Even Eugenie, 28, admitted earlier this year that it can be tough in the unique limbo she and her sister live in as "minor royals". They're close to the throne (Beatrice is eighth in line, Eugenie ninth) — but not close enough for a full-time job with the Queen.

"There is no precedent, there is no protocol," she told Vogue. "We are the first: we are young women trying to build careers and have personal lives, and we're also princesses and doing all of this in the public eye."

Here's what life's really like for the second-tier royals.

ROYAL PROTECTION

While Prince William and Prince Harry are each afforded an elite Scotland Yard squad to guard them, their cousins — the children of Prince Andrew and Sarah Ferguson — were actually stripped of their 24-hour police protection in 2011 amid public outcry over the $101,0000 annual cost.

It infuriated the Duke of York, who was then forced to rehire his daughters' bodyguards out of his own pocket.

NON-WORKING ROYALS

Without a piece of the Sovereign Grant (that is, the annual cut of profits from the Crown Estate that bankrolls the Royal Household) Eugenie and her sister Beatrice, 30, have been forced to live their lives in the public eye … but with actual jobs.

Perhaps sensing the awkward position this put them in, their father put up quite a fight to have his daughters included in the Sovereign Grant.

The duke wanted Beatrice and Eugenie to become "full-time" royals like their cousins, which comes with a list of official duties and separate flats in Kensington Palace, but his pleas to the Queen were rejected.

It's understood Prince Charles — who is heir to the throne — was very supportive of his mother's decision, as he was keen to create a more streamlined monarchy.

But just because they're not included on the royal meal ticket, Eugenie and Beatrice haven't exactly been slumming it.

The pair shared an apartment within St James's Palace until April this year, at which point Eugenie and her soon-to-be husband moved into Ivy Cottage (next door to Meghan and Harry's place) at Kensington Palace.

Eugenie works as an associate director for the Hauser & Wirth art gallery in London, while Beatrice has a job at US technology firm Afiniti.

By comparison, their aunt Princess Anne probably did her daughter Zara Tindall (nee Phillips) a favour when she refused the Queen's offer to give her a "princess" title like Eugenie and Beatrice.

The professional equestrian and mum-of-two has managed to stay relatively low-profile while maintaining strong ties to her royal family. Zara's carved out a career worth millions through endorsements and business deals and dodged most of the intense public scrutiny applied to her titled cousins.

And while Eugenie and Beatrice may not receive any money from the taxpayer, their glittery lives have certainly raised some eyebrows over the years. According to iNews, between November 2014 and December 2016, the princesses took approximately 25 foreign trips between them.

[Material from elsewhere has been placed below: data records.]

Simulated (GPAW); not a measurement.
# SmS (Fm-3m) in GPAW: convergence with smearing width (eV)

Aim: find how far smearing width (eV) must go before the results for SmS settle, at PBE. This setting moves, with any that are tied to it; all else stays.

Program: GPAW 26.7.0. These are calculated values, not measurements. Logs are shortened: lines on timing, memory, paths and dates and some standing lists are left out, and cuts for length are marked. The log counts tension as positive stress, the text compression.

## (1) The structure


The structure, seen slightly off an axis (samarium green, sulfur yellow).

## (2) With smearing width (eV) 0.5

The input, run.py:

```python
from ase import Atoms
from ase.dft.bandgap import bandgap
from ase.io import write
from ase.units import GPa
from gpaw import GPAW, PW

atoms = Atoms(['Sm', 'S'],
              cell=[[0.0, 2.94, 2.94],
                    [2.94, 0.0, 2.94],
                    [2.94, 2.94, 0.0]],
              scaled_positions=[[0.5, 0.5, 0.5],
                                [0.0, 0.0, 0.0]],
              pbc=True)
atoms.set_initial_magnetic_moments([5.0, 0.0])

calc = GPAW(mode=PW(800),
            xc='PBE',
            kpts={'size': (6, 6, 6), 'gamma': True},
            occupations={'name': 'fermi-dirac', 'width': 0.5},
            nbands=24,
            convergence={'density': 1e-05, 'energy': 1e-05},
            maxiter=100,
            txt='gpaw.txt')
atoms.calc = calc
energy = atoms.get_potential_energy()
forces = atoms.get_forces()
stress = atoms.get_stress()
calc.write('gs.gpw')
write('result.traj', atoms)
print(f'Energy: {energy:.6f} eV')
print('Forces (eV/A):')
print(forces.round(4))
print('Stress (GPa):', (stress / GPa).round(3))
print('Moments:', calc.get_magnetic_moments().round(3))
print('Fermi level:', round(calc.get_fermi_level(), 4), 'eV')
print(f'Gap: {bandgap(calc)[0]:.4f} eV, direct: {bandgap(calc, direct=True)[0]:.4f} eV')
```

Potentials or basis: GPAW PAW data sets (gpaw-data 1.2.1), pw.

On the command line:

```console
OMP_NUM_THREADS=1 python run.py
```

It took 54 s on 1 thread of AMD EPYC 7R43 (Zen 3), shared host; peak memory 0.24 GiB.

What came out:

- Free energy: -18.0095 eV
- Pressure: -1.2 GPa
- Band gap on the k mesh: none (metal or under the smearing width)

They've also got a very glitzy inner circle, made up of celebrities including David and Victoria Beckham, Ed Sheeran (who could forget Beatrice slicing his face with a sword at a party in 2016?!), Robbie Williams, Mila Kunis and Ashton Kutcher, Ellie Goulding, George and Amal Clooney, supermodels Karlie Kloss and Kate Moss, and actor Eddie Redmayne.

Not a bad life.

SOCIAL MEDIA

She may get a raw deal in the royal stakes, but there's one thing Princess Eugenie has over her higher-profile cousins: an Instagram account.

Even Harry's wife Meghan Markle was forced to shut down her social media accounts once they became engaged, but apparently no such protocol surrounds the York sisters.

Eugenie runs her own personal account (@princesseugenie, in case you're interested), filled with personal photos of herself and her family, along with some snapshots of her working life.

Meanwhile, Beatrice's private account was accidentally revealed in July by her famous pal Karlie Kloss in an Instagram story.

The Victoria's Secret model was posting various reactions to her engagement to Joshua Kushner from her friends — one of which was Beatrice, under the handle @beayork.

The private account still exists, but is inaccessible to those outside her inner circle — currently, she has approved just 658 followers.